Who's calling, really?
Who's calling, really?

Last December I received a call from my bank, checking in with me due to an unusual amount of credit card activity on the internet. I had been doing a lot of holiday shopping online, but when they started asking me questions about my personal information, I got suspicious. Since I had no way to authenticate the caller, I terminated the call and immediately called the bank's toll-free number. Thankfully, the representative confirmed that the previous call was legitimate. But the process made me more aware of the risks of ID theft and fraud over the phone.

Most call centers are authenticating callers by asking some combination of the same set of questions. Yet these venerable “knowledge tokens” are quite vulnerable to ID theft, even through simple genealogy searches on the internet. Answering these questions for customer service reps opens the door to insider-assisted fraud, which is on the rise.
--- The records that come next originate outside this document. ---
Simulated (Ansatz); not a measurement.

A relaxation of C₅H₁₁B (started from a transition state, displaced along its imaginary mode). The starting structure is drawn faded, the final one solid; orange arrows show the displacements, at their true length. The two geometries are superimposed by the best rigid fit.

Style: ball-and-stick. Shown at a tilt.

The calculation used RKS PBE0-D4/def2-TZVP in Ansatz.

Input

I'd prefer to see multifactor authentication utilized in call centers, like it has been in online systems. Voiceprint technology has been proven effective in dozens of password resets, and would streamline the authentication process over the phone. TD Waterhouse recently deployed a system I'd like to see more companies emulate. Their customers just say their phone number and a secret date. It is fast and secure, and not vulnerable to fraud due to ID theft.

It is about time enterprises, especially financial institutions, implement multifactor authentication systems for their call centers. Now that the technology is proven and successful deployments are in place, the obstacles to implementation are out of the way.